Generally, trustees set policy directions and hire presidents, presidents hire top administrators, and faculty go about the work of instruction as guided by those administrators’ policies.
“The resolution is a real clear signal to administration that collaborative work has broken down,” Guerrero said. He added that he and other professors would have wanted Coley to have consulted with the faculty’s academic senate on the provost’s removal.
By one count conducted by The Chronicle of Higher Education, 23 college faculty groups around the country had issued no-confidence statements against their administrators by September of this year.
“Throughout my presidency at Cal Poly Pomona, I have supported and engaged in shared governance and that commitment remains strong,” Coley said in a statement to LAist.
Guerrero’s expectation isn’t new or unique to his campus. Shared governance goes back over 100 years and was affirmed by faculty and university boards in a 1966 document underlining that the three groups should share in the running of various parts of the university.
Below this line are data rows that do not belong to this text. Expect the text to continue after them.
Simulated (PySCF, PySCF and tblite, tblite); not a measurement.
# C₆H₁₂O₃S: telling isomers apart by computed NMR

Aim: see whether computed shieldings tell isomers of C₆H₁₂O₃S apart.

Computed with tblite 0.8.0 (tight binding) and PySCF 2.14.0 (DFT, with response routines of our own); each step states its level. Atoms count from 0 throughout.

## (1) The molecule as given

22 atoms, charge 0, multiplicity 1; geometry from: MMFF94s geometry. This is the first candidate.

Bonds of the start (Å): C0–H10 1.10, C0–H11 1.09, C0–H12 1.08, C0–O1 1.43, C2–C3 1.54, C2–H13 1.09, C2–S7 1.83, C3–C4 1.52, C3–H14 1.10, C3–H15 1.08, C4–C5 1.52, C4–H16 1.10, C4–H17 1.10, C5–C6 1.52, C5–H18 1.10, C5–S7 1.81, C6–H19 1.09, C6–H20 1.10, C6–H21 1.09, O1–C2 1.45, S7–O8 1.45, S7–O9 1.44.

Guerrero would have wanted the president to engage in a robust debate about the effects of removing the provost. The way Coley did so, faculty said, contributed to confusion and instability.
Unwelcome surprises
Faculty at nearby California State University, Fullerton had similar complaints this past February when they received an email from then-President Fram Virjee that a search was underway for an interim provost.
“My initial response was surprise. Why? I would like to know what's going on,” said Aitana Guia, a history professor at California State University, Fullerton and co-president of Researchers and Critical Educators.
The email didn’t name Provost Carolyn Thomas so it was unclear, Guia said, whether Thomas had been fired. Thomas had been a role model, Guia said, as a woman who was a renowned scholar in the field of American studies and who was carrying out changes to improve learning, such as better student advising, a proposal Guia said has been abandoned by the new provost.
In response to a request to comment on Thomas’ removal, Cal State Fullerton spokesperson Cerise Metzger said that the “provost position is a member of the management personnel plan (MPP). MPP employees serve at the pleasure of the president, and the non-retention of an MPP is not subject to shared governance.”
She added that Virjee addressed the Academic Senate on March 2 to talk about the appointment of an interim provost. Metzger said she did not have enough information about Thomas’ advising program to comment on it.
Unlike the Pomona campus, Fullerton’s Academic Senate did not issue a no-confidence vote against Virjee. He retired in July.
The details behind the two provosts’ removals are hidden from public view in personnel files, which are not disclosed.
The 'corporatization' of the university
Observers say these kinds of conflicts between faculty and administration over the direction of a college or university are becoming more common.
“Because of the corporatization of campuses, they've been moving to have much more top-down decision making,” said Adrianna Kezar, director of the Pullias Center for Higher Education at USC.
For example, Kezar said, many universities have been hiring more part-time faculty as a cost-cutting move. That’s a policy direction many organized faculty groups have asked top administrators to stop.
Full-time faculty, she added, have more time to mentor and guide students than do part-time instructors.
“The money for faculty and for instruction has gone down dramatically over the last 30 or 40 years,” Kezar said. “The money for administration, the money for marketing, branding and all these kinds of corporate things has gone way up on campuses."
How do shared governance conflicts affect students?
Low graduation rates have pushed universities such as the CSU system to pressure students to reach graduation day and improve the supports for them to achieve that goal. Increased transfers from community colleges also mean that students on many campuses spend less than four years on campus, often not enough time to learn about and get involved in the workings of their university.
“It's hard with students … they're here with us for a couple years and it's a very transient population,” Guerrero said.
There’s one solution to that: Add students to the shared governance formula. It adds work to the running of the campus but experts say it’s good for students.
“For students, yes, the more voices that are at the table including their own, the better the policies are,” researcher Kezar said. “We've got a lot of evidence to that effect … shared governance is very beneficial for students.”